I often get requests asking how to get started in information security. I can't blame people, it is an extremely exciting field. What I like most about it is that everything is so new; often there are no rules on how to do things. You make the rules up as you go along, almost like blazing a path in the wild jungle just as the explorers did hundreds of years ago.

Here are some suggestions on how to get started based on my experience. I feel these work regardless if you are an existing IT person or coming from a different field. Personally, my background was a History major that spent four years in the Army driving around in tanks, so if you have the passion anyone can get started in this field.

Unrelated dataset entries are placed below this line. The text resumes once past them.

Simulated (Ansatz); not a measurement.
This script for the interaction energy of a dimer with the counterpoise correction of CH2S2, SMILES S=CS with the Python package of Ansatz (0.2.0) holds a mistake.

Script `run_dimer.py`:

  1. First, remember that information security is a very broad field with many different areas you can get involved in, such as network security, application security, system security, database security, human security, penetration testing, forensics, or even higher level policy issues. Start exploring and researching the different areas and see what interests you the most. Passion is key here, if you are not passionate about an area you will not be good in it. Also, the information security field has quickly grown very large, at some point you have to start focusing and specializing.
  2. The best way I have found to get good at security is learning how things work. Beginners often want to jump in and start breaking things. Professionals know that you need the foundation of how things work. Once you learn how things work, that foundation combined with a healthy dose of curiosity and initiative will teach you how to break things. If network security interests you, learn everything you can about how networks and packets work. Tools like Wireshark should be your friend. If application security interests you learn everything you can about coding. If system or database security interests you, learn everything you can about how those systems work. Setup your own lab and play with the technologies in your field (Amazon cloud anyone), read books and follow the blogs on leading experts in those areas. Think like a 3 year old, become a sponge and absorb everything you can.
  3. Once you have the foundation start reaching out to the community. Join maillists or forums that specialize in your area such as the Honeynet Project or attend conferences and talks that interest you such as the SANS Institute. In addition, volunteer your time and effort. For example if there are any key tools in your field, offer to help coding patches, writing documentation or testing the tools and providing feedback. As you learn more start publishing whitepapers or tools that can help others, perhaps help with and even present at security conferences. My experience has been the more you contribute to the community, the more you get back.
  4. Once you start becoming involved, you have to be very active to stay current. What you know now has a half life of about 18 months. Technology and threats change at a mind-blowing pace in this field. Be prepared to be watching and learning on a daily basis. You will never know it all.